Casaubon’s Book asks what we’re going to do for a living in post-peak oil. To date she's had 93 comments discussing getting down to basic jobs in a depressed economy.
Pity the poor money managers. With no money, what will they manage?
Crunchy Chicken posted on The Economist’s debate on whether rising food prices are good or bad, followed by a thoughtful group of comments.
I say, if rising prices for everything wakes up anyone who could even think of voting for McCain, then the oncoming tsunami of pain will have served its purpose.
We are crumbling, people, and we can’t stand another 4 years of McBush.
Wednesday, August 6, 2008
It's Not Easy Being Green
Human nature being what it is, when you get a group of people together, you get arguments and grumblings and people gaming the system. The article in today’s New York Times ‘Dining In’ section talks about the difficulties of policing the producer-only rules at farmers’ markets.
According to Michael Hurwitz, director of Greenmarket, “those who are violating our rules are cheating, and it should be personal integrity that catches it, rather than an inspection. Do I wish we had 20 more inspectors? No. I wish we had no cheating in the system.”
Stacy Miller, executive secretary of the Farmers Market Coalition, a national nonprofit created in response to requests for more information, resources and representation about the industry, said there is no consensus on producer-only rules.
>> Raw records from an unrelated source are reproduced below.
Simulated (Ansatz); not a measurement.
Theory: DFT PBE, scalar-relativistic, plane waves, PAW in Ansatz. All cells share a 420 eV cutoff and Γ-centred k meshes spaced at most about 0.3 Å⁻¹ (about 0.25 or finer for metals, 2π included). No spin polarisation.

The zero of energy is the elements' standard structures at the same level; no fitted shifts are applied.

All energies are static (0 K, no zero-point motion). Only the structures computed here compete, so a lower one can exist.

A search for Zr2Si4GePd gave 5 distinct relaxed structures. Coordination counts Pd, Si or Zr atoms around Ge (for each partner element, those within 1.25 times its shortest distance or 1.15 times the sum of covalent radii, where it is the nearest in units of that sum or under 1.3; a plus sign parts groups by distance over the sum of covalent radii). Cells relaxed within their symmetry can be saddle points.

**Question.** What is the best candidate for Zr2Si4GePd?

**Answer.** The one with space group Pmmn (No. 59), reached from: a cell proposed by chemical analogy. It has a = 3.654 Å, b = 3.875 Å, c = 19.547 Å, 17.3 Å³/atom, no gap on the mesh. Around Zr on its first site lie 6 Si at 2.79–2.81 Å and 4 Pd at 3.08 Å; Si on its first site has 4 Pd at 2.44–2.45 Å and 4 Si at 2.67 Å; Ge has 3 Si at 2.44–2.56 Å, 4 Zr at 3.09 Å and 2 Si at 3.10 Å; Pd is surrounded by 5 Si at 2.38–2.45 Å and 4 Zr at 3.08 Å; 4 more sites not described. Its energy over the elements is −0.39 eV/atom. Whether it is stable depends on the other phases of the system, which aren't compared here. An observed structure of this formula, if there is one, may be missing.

So what will the Oak Park Farmers’ Market be? According to the proposal before the Municipal Advisory Council, the Community Certified Farmers’ Market will be “An open-air pedestrian based market that offers a variety of fresh and eco friendly produce, fruits, baked/specialty foods and musical entertainment for the local residents...The State of California Agricultural Commissioner will certify that the farmers will sell food produced directly by the farmers themselves. "
Whatever the rules are, what I want is the market. Not simply because I need to know the provenance of my plums or the name of the farmer’s daughter or to eat pesticide-free peaches. I want what a friend said she craves – social – an adjective-turned-noun. And not just anonymous chatting while you bag a few onions, but a deeper relationship with everything and everyone that will cut through the alienation, homogenization and sterility of what our lives have become in the guise of progress.
So Ms. Farmer, you can tell me the history of your heirloom tomatoes. I’ll listen. But I’d rather you feed me. Because I’m hungry.
Sunday, August 3, 2008
A 'Dear Al' Letter
There, I said it and shortly I will hit publish and it will be out in the world forever. Please don’t take my first born … unless you’re willing to pay for her next 2 years of college.
Lord knows I tried. I read the reviews of “The Assault on Reason”and bought the book in hard copy even. A third of the way through was all I could handle.
Once burned, I borrowed “Earth in the Balance”, from our community library just up the street (will that absolve me?). I succeeded in getting halfway through, even enjoying the parts about how weather effects history and how the French Revolution could have been helped along because of bad harvests.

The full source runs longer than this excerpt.